The GMRT reionization effort aims to map out the large scale structure of the Universe during the epoch of reionization ( EoR ) .
Removal of polarized Galactic emission is a difficult part of any 21 cm EoR program , and we present new upper limits to diffuse polarized foregrounds at 150 MHz .
We find no high significance evidence of polarized emission in our observed field at mid galactic latitude ( J2000 08h26m+26 ) .
We find an upper limit on the 2-dimensional angular power spectrum of diffuse polarized foregrounds of [ l ^ { 2 } C _ { l } / 2 \pi ] ^ { 1 / 2 } < 3 K in frequency bins of width \delta \nu = 1 MHz at 300 < l < 1000 .
The 3-dimensional power spectrum of polarized emission , which is most directly relevant to EoR observations , is [ k ^ { 3 } P _ { P } ( k ) / 2 \pi ^ { 2 } ] ^ { 1 / 2 } < 2 K at k _ { \perp } > 0.03 h Mpc ^ { -1 } , k < 0.1 h Mpc ^ { -1 } .
This can be compared to the expected EoR signal in total intensity of [ k ^ { 3 } P ( k ) / 2 \pi ^ { 2 } ] ^ { 1 / 2 } \sim 10 mK .
We find polarized structure is substantially weaker than suggested by extrapolation from higher frequency observations , so the new low upper limits reported here reduce the anticipated impact of these foregrounds on EoR experiments .
We discuss Faraday beam and depth depolarization models and compare predictions of these models to our data .

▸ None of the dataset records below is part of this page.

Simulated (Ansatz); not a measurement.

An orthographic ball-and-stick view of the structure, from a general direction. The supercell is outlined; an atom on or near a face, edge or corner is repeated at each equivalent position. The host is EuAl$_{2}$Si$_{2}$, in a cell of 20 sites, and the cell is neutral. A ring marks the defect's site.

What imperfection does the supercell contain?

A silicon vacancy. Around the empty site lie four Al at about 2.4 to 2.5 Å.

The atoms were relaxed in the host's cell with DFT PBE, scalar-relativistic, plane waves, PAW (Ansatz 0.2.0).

We report on a new technique for polarization calibration using pulsars , as well as a new technique to remove broadband radio frequency interference .
Our data indicate that , on the edges of the main beam at GMRT , polarization squint creates \sim 3 % leakage of unpolarized power into polarized maps at zero rotation measure .
Ionospheric rotation was largely stable during these solar minimum night time observations .